Would they have meant anything to 99 percent of Americans 50 years ago? Yet now they are as recognizable and intuitive as a red light. We needed these symbols to help us navigate the linear, largely tape-driven technologies—audiocassettes and VCRs—that emerged more than three decades ago. Each new consumer-technology platform creates the need for new verbs. The first generation of television and radio gave us knobs that meant "change the channel" or "adjust the volume." Thanks to CDs, "fast-forward" and "rewind to the next chapter/song" have entered the pantheon. After a few years of seeing these icons on multiple appliances, they become second nature to us.
Verbs carry over from platform to platform, but new platforms also create new verbs. "Move to the next chapter/page" is largely a digital verb, the kind of basic command you need when dealing with a medium that knows something about the structure of the information it's presenting. You don't skip ahead automatically to the next chapter on traditional video, film, or audiotape unless it has been augmented with digital information that tags chapter or song divisions. Old cassette-tape players used to get around that limitation by looking for patches of silence in the audio signal and interpreting those patches as song breaks, which worked fine if you weren't listening to John Cage.
In the age of iGadgets, it is the loss of control that requires new verbs: We're handing decision making off to software, letting it set the mood at the party or suggest books to us. For the most part, I think this is a good thing, a technological trend likely to produce more diverse media consumption in the coming years as we shuffle through ever larger libraries. But smart algorithms, like smart pets, need to be trained. You have to give the software good feedback about its recommendations. That feedback needn't be nuanced; in fact, if the ultimate aim is to create new verbs that are universally recognized, the simpler the better.
So here's my proposal. Any media platform that relies extensively on recommendations needs two universally recognized verbs, as fundamental as stop, play, cut, paste, open, and close. They would embody the commands "don't ever suggest this again" and "pay no attention to what I'm doing"—or in shorthand, "remove" and "ignore."
Remove is simple enough: When you're in the subway and Jethro Tull's "Aqualung" comes on, you click remove once and that hideous flute solo is forever banned. Do that for a few weeks, and you'll have a shuffle rotation that you can listen to without frantic adjustments. When your TiVo decides that you might like Fear Factor and starts recording episodes for you, you can tell it with one stern admonition: never again.
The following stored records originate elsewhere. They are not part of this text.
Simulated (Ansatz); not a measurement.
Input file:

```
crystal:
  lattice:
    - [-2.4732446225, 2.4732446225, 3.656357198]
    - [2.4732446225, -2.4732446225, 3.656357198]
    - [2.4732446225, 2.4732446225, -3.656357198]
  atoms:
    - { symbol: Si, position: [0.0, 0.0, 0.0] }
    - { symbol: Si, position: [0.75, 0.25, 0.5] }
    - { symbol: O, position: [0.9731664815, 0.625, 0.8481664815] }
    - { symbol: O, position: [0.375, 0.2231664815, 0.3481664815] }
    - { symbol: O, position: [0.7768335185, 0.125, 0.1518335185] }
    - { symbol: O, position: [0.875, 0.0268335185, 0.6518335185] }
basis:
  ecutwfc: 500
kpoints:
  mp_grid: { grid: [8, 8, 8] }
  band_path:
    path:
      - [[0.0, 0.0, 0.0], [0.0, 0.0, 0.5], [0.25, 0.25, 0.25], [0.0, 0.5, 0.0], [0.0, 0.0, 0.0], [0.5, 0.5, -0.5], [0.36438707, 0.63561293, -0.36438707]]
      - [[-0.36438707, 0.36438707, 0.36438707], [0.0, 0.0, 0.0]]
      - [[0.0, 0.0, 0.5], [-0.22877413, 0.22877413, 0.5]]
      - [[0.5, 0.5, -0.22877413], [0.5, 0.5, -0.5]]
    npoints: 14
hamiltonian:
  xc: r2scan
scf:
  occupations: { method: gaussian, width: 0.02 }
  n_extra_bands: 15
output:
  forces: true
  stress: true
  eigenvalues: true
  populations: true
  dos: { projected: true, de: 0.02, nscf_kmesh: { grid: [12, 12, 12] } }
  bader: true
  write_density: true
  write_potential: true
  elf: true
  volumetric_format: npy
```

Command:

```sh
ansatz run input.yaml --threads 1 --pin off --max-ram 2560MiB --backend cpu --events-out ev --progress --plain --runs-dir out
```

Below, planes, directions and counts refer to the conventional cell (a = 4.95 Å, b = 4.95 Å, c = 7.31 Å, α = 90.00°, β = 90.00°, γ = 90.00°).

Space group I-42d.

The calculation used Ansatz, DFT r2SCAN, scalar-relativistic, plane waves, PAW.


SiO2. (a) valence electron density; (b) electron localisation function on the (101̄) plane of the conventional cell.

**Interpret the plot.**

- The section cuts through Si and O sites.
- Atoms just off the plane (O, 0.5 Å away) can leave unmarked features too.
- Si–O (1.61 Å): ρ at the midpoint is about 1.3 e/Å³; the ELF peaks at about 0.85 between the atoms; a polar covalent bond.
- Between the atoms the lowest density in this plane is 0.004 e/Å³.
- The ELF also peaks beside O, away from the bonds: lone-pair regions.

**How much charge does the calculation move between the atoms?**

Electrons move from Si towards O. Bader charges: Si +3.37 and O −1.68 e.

Ignore is a command directed at algorithms that learn by watching your behavior, like Amazon's recommendation system. Anyone who has bought more than a few books from Amazon knows how one quirky purchase can suddenly throw off the recommendation engine. You order a copy of Curious George Flies a Kite for your nephew, and for the next three weeks Amazon seems convinced that you've regressed to a kindergarten reading level. With an ignore button, however, you can simply say, "Don't pay any attention to this particular purchase; it's an anomaly."
You can find examples of these verbs already implemented throughout the digital worlds. TiVos include the wonderfully intuitive "thumbs up/thumbs down" buttons built right into the remote control. A number of browsers let you adopt a "private browsing" mode that doesn't record your surfing itinerary for as long as the option is selected. (Cynics sometimes call this porn mode.) The major search engines recently adopted a new hypertext standard called "no follow" that allows you to link to a page online without the search algorithms interpreting your link as an endorsement of the site. Amazon offers tools to modify its recommendation engine and does a great job of explaining the logic behind its picks. And you can tell Apple's iTunes software to take a song out of shuffle rotation, but you have to click through three different windows to do it.
The World Wide Web has its own version of shuffle play: a site established a decade ago called URouLette (www.uroulette.com). If you click the image of a roulette wheel on the front door, it takes you to a random page somewhere on the Web. Although not as useful as Google, the site provides a good introduction to the Internet's vast database.
The diversity of these solutions suggests just how serious the need for these new verbs is. But diversity is also part of the problem. For example, imagine living in a world in which every CD player had a different symbol for stop and play. Having too many solutions means that the people who end up using them are either the people who bother to read the instruction manual or the people who don't need to read the manual. Most consumers don't realize that these training tools exist, because they haven't been standardized into a simple, consistent vocabulary.
Designers, take heed. We need simple symbols that will help our smart software get smarter. The trend here is a dramatic one. Software recommendation engines were unheard of 15 years ago and have only been adopted in any mainstream sense for 5 years. Imagine how many cultural and social decisions will be made through them 20 years from now. If those decisions are going to be smart ones, the software algorithms will need to be trained by their masters.